I don’t have a website reference for you, sorry. If you’re interested in visual effects, there used to be a magazine on the stands called VFX that did a pretty good job covering the new techniques.
But if I understand what the OP is referring to, this isn’t a visual effect. As others have suggested, it’s achieved by removing frames. I most frequently see it used in trailers; there’s a shot in the movie that scored highly with test audiences, so the producer wants it in the trailer, but it’s too long, so it’s compressed in the middle. Hypothetical example: Imagine a shot of Lara Croft Tomb Raider where the camera looks over her shoulder from behind, seeing what she sees as she enters a spectacular space. The camera then dollies forward, panning sideways to stay focused on Lara, so that at the end we’re looking back on her face when she says, “Impressive.” In the actual (hypothetical) movie, this shot is seven seconds long, which doesn’t sound like much but is in reality way too long for a thirty-second TV commercial. So the editor modifies the shot so we get about a second at the beginning, showing the space; the camera move is highly compressed, so we zoom forward; and then we go back to normal frame rate at the end for the second it takes to see Lara’s face and hear the line.
This is accomplished by not just removing every tenth frame or whatever: It’s done by removing nine out of ten frames, or however many are necessary to compress the shot to the desired length without making the contents unrecognizable.
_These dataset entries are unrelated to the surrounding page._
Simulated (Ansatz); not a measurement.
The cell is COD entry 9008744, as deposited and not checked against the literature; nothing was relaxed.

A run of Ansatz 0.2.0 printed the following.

(Do the math: 24 frames per second in Western film. A seven second shot, 168 frames, shrinks to, say, three seconds, or 72 frames. The first 24 and the last 24 are intact. That means the 120 frames in the middle of the shot are compressed to 24; out of 120 frames, 96 are removed. That’s four out of five.)
The reason this has become popular is that with the new digital editing tools it’s relatively easy to accomplish. In the old days, where you were physically cutting film, this would have been a nightmare. But now, on an Avid deck (or whatever), you can easily go through a snippet of film and tell the machine to take just this frame and just this frame and just this frame and stick them all together. It can be time-consuming, but we’re talking a couple of minutes, whereas before it might have been half an hour.
Even better, if the resulting “swoop” is unreadable to the eye, you can modify your choices by pushing the frame selections forward or backward a couple to maintain enough coherence in the image that the audience can tell what it is. In other words, rather than blindly choosing every fifth frame (1, 6, 11, 16, 21, 26, etc.), if that makes the sequence too choppy, you can try slipping alternating selections closer together: 1, 5, 12, 15, 22, 25, and so on. The slight increase in “persistence of image” will help your eye decipher it, but it’s going so fast you don’t notice the herky-jerk timing.
Frames are sometimes removed for other reasons, too, which is perhaps where the original idea for the technique came from. I can’t tell you how many times I’ve seen a fight scene where a frame or two is removed at the moment somebody gets struck in the face, for example. Similarly, slapstick comedy, especially hits and pratfalls, can sometimes be punched up by the careful removal of a frame at a particular point.
And slow-motion can sometimes be “recovered” using the same method. If you’ve shot a sequence at 48 frames (twice normal film speed, resulting in half normal speed on playback), it’s pretty straightforward, albeit laborious, to go through and pull out every other frame to get it back to the 24-frame standard. I seem to recall some major film in the last couple of years doing this: There was an inexperienced director who had shot some important moment in slow-motion to emphasize the lead character’s emotional transition, but in the editing room it didn’t work, so the editor had to strip out alternating frames at some bizarre ratio to make the shot look “normal.” I want to say it was Bridget Jones’s Diary, but I may be misremembering.
Oh, one more thing:
A “crash zoom” doesn’t involve tracking. All it means is a very fast zoom. If you’ve seen the trailer for Tarantino’s upcoming Kill Bill, there’s a crash zoom at the point all the bad guys come running into some room; the camera starts wide so we see the crowd dashing in, then they stop and there’s a crash zoom to the guy in the center so we have an extreme closeup of him screaming, and then there’s a reverse crash zoom back to the wide angle so we see the crowd charging forward again.
What you’re thinking of is the “tracking zoom,” or the “Vertigo effect” after its prominent use in the Hitchcock film. The idea is (almost) as you have described it: The camera tracks or dollies forward while the zoom backs out, or vice versa. It works because the way different lenses see the same material. With a short lens, foreground material pops out while the background recedes; with a long lens, the background comes forward, creating a flattened look.
A famous recent use of this technique is in Goodfellas, where Ray Liotta and Robert De Niro are sitting at the table in the diner with a window between them in the wall behind them. The camera slowly tracks backward while the camera operator zooms in at the same speed. The effect is to keep the foreground characters in the same position, but to slowly make the background swell in significance, as if to suggest that reality is overtaking these two criminals and they’ll no longer be able to live in their own world.
Anyway, let me know if you have any questions or if any of this is unclear.